Rocky, Welcome.
This is my take, after a little over a year learning from the guys on the forum, Howard's FAQ, the HI Site, and many, many Nepai sites on the web, just for background.
"The" blade began as a weapon, dropped off in the area when Hannibal passed by. It has been developed across the varied terrain of Nepal by farmers, village kamis, warriors and armourers. Most of it's development was as a daily agricultural tool, but it was always flavored with the probability that it would be needed as a weapon. Some are weighted more in one direction than the other. Another major factor in development was the terrain in which a given style either "began life" or "outlasted competition" in any given area. Then, just to confuse things, each blade's area of influence began to overlap many of the others. The mix is also spiced with designs intended purely for the military.
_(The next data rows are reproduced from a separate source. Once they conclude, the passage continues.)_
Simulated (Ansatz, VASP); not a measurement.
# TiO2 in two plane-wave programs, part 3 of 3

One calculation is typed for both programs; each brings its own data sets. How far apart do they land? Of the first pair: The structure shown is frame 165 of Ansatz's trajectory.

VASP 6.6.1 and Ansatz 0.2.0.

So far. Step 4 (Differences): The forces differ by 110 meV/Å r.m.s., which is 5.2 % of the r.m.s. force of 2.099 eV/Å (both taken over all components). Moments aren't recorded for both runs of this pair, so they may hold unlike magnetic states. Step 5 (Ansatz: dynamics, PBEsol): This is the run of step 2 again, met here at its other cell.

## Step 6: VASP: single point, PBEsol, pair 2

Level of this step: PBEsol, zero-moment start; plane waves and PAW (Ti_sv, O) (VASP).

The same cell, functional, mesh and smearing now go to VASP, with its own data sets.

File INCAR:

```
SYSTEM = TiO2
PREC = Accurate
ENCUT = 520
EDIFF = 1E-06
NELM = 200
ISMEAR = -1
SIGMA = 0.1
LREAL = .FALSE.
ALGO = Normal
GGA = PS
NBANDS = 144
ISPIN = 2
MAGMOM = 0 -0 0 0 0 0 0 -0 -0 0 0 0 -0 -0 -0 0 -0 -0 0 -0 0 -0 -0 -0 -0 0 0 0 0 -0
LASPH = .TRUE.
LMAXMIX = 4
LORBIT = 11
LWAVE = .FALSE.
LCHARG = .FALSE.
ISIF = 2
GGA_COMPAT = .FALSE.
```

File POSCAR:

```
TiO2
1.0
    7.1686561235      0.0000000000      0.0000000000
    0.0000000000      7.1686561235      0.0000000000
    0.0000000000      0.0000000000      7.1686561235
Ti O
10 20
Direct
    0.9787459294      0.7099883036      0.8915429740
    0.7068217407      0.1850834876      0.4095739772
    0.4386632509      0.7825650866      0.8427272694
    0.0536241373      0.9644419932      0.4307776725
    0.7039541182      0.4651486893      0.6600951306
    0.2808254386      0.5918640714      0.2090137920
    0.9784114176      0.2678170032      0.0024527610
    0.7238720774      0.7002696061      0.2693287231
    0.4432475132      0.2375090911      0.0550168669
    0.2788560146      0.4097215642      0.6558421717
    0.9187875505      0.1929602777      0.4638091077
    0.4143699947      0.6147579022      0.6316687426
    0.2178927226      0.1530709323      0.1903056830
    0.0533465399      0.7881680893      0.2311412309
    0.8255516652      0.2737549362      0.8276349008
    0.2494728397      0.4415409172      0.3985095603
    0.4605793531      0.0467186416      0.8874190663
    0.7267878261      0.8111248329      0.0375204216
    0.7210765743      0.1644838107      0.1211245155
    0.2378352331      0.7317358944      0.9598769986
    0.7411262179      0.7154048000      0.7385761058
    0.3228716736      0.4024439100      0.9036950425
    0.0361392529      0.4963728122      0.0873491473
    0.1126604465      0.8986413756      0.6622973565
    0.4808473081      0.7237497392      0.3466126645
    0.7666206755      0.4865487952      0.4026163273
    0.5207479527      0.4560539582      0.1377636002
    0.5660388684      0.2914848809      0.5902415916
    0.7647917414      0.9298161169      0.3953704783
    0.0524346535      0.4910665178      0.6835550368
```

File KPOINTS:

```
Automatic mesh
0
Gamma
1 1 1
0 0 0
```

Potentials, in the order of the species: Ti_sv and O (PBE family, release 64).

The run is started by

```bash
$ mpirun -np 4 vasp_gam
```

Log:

Finally, what HI has selected to make, falls into two broad groups - wide bladed choppers, and the leaf-bladed slicers. Both overlap each others' abilties, but the slim blades developed in viney, grassy areas don't chunk firewood well, and the big choppers don't build as much speed, and won't cut springy brush and vines. Sizes, IMHO, are like clothing sizes - Heber wears a 25" AK (and pretty well dressed he is, too

), but I'm a size 15-20 in most blades. The Ganga Ram is the chopping king, at one end of the spectrum, and the Kobra is probably the slicing/slashing king at the other. Yvsa's Cherokee Special is a heavily fullered wide blade looks like a chopper (and is) but is light enough to build speed for slashing (and does). The fun comes when you get (as you propose) one from each end of the spectrum, and then start working toward the middle.